Chandler v. Kenyan
This text of 862 So. 2d 1182 (Chandler v. Kenyan) is published on Counsel Stack Legal Research, covering Louisiana Court of Appeal primary law. Counsel Stack provides free access to over 12 million legal documents including statutes, case law, regulations, and constitutions.
Opinion
Quinden J. CHANDLER, Plaintiff-Appellant,
v.
Ed KENYAN, et al., Defendants-Appellees.
Court of Appeal of Louisiana, Second Circuit.
*1183 Perkins & Associates, Ltd. by Mark A. Perkins, Kerry W. Cockrell, Shreveport, for Appellant.
R. Lane Pittard, Bossier City, James M. Johnson, Minden, for Appellees, Edwin L. Kenyan and Kenyan Enterprises, Inc. Appellee.

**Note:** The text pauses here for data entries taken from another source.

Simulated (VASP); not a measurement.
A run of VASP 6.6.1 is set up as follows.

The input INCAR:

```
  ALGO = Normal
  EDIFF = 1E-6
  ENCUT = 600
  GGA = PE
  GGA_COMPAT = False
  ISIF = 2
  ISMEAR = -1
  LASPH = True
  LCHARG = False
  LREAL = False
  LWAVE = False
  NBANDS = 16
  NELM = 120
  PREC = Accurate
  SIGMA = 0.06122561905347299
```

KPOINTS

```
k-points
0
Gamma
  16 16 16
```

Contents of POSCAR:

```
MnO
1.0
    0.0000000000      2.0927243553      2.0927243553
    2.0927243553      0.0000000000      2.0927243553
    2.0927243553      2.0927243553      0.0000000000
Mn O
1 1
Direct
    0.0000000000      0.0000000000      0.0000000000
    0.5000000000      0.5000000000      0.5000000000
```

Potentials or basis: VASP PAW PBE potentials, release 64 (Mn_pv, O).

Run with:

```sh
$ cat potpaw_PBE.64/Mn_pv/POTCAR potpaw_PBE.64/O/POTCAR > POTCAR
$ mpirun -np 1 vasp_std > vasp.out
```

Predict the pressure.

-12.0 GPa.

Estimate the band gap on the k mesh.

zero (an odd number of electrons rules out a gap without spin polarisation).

Before BROWN, GASKINS and CARAWAY, JJ.
GASKINS, J.
The plaintiff, Quinden J. Chandler (Chandler), seeks reversal of the trial court judgment granting an exception of prescription in favor of the defendants, Edwin L. Kenyan (Kenyan) and Kenyan Enterprises, Inc. (Kenyan, Inc.). The court dismissed the plaintiff's suit to recover damages for breach of an employment contract. For the following reasons, we reverse the trial court judgment and remand for further proceedings.
FACTS
On November 27, 2000, Chandler began working as chief operations officer of Kenyan, Inc. in Springhill, Louisiana. The company operates several grocery stores in that area. According to Chandler, he entered into an employment contract with the defendants. He bases his claim upon an agreement, entitled "Offer of Employment," executed by the parties on November 30, 2000. The document outlined Chandler's salary for a period of two years, fixed the criteria for bonuses, retirement benefits, and specified vacation and personal leave periods.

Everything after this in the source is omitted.